Cutting-edge magnet technology for fusion power to be tested in the US

The company behind the breakthrough plans to deliver fusion power in the 2030s.
Loukia Papadopoulos
Tokamak Energy's HTS magnet.jpg
Tokamak Energy's HTS magnet.

Tokamak Energy 

Tokamak Energy announced through a press release on Thursday that its magnet technology will be exposed to extreme conditions to test lifetime fusion power plant performance in a United States national laboratory.

The process of generating clean, sustainable fusion energy requires strong magnetic fields to confine and control hydrogen fuel, which becomes a plasma several times hotter than the Sun inside a tokamak.

The magnets must be able to withstand secondary gamma rays, a form of electromagnetic radiation similar to X-rays, in order to maintain efficient power plant operations. 

To this end, Tokamak Energy built and commissioned its specialist gamma radiation cryostat system – a vacuum device to provide thermal insulation for the magnets – at its Oxfordshire headquarters.

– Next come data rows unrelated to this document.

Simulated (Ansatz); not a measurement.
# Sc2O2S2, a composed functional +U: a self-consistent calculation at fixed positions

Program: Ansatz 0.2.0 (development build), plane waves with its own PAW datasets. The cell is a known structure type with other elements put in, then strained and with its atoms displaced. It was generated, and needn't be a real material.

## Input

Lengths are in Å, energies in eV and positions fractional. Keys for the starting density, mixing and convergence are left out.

Strong magnetic fields are generated in the system by passing large electrical currents through arrays of electromagnet coils that will surround the plasma in future power plants.

A system rebuilt in a new location

Now, the system will be sent to the Gamma Irradiation Facility (GIF) based at the Department of Energy’s Sandia Laboratories, Albuquerque, where it will be reassembled in its final form. 

GIF is one of the few places in the world capable of housing the system while exposing the company’s breakthrough high temperature superconducting (HTS) magnets to a power plant representative dose rates – sufficient in intensity and energy – of gamma radiation.

“Our pioneering magnet technology must withstand extreme conditions to keep fusion power plants running in the future. The specialist Sandia Laboratory is ideally configured to test magnet durability and performance when exposed to gamma radiation. It is essential to push the boundaries now as we scale up our operations towards commercial fusion,’ said Dr Rod Bateman, HTS Magnet Development Manager at Tokamak Energy.

Individual magnets will now be analyzed in tests that will run for six months at the New Mexico facility.

“The GIF is a unique facility that can provide high doses of gamma radiation to large test objects. We look forward to working with Tokamak Energy to advance fusion technologies,” said in the statement Don Hanson, GIF Facility Supervisor at Sandia National Laboratory.

Tokamak Energy has led the way in recognising the opportunity to apply and develop HTS technology for fusion energy and has an ambitious mission to deliver fusion power in the 2030s.